Launch House, a startup community dedicated to building for the new Silicon Valley, debuted its first fund, House Capital, on Tuesday with $10 million committed to invest in early-stage companies within its community and external high-growth startups. The investment thesis is broad across the tech landscape but includes Web3 innovations.
“Launch House is basically a membership community for startup people,” co-founder Brett Goldstein told CoinDesk in an interview. “We have these co-living residency programs where they live in this house in Los Angeles or this house in New York and they build their startups in these houses. Obviously, it makes a lot of sense for us to invest in the best companies that come through those houses.”
Funding for House Capital came through a number of limited partners across tech and entertainment companies plus general partners from other funds, including Andrew Chen and Sriram Krishnan from Andreessen Horowitz (a16z) and James Currier from NFX. In February, a16z led the $12 million Series A round for Launch House.
A16z launched a record-breaking $4.5 billion crypto fund in May, and NFX recently committed $62.6 million in follow-on investments in portfolio companies that included some crypto names.
House Capital will invest up to $150,000 in each deal with investments happening as the firm comes across new companies rather than at a set pace, said Launch House co-founder Michael Houck. The fund has already deployed capital to 17 startups, and the majority were Launch House veterans. The investments included crypto-accounting software Coinbooks.
Goldstein, Houck and fellow Launch House co-founder Jacob Peters serve as the general partners of House Capital.
The majority of House Capital returns will be invested back into Launch House to bolster its programming and member experiences. Founders backed by House Capital will receive lifetime memberships to Launch House and its amenities, including fundraising support, digital cohorts and in-person residencies and retreats.

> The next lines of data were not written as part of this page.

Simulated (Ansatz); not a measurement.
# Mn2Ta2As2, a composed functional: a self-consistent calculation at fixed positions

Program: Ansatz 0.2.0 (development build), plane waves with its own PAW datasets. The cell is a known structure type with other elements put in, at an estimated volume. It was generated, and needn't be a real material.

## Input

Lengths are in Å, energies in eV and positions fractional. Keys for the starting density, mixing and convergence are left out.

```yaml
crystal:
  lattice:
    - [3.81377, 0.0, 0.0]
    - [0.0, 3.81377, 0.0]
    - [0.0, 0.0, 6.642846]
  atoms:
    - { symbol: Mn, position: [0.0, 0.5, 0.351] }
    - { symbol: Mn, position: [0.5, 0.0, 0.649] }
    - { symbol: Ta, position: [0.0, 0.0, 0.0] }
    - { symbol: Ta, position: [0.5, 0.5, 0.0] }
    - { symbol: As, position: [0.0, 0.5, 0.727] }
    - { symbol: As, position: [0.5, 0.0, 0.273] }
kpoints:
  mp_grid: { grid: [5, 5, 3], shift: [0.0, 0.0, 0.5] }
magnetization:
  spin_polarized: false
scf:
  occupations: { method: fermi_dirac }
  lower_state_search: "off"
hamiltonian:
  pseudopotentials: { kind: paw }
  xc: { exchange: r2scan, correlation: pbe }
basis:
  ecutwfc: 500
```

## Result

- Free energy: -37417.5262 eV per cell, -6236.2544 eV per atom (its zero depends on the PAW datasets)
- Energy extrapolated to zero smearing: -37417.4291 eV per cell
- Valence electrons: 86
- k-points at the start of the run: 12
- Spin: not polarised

Launch House is debuting its first fund during a global bear market that saw crypto venture capital investments drop 26% year-over-year during the first six months of 2022, but the partners aren’t worried about the timing.
“If you are able to raise a fund, and we were very fortunate to be able to do that, it provides a crazy opportunity where you’re not competing as strongly as you would have last year against other people trying to raise their first funds or big firms continuing to deploy at the same rate,” explained Houck.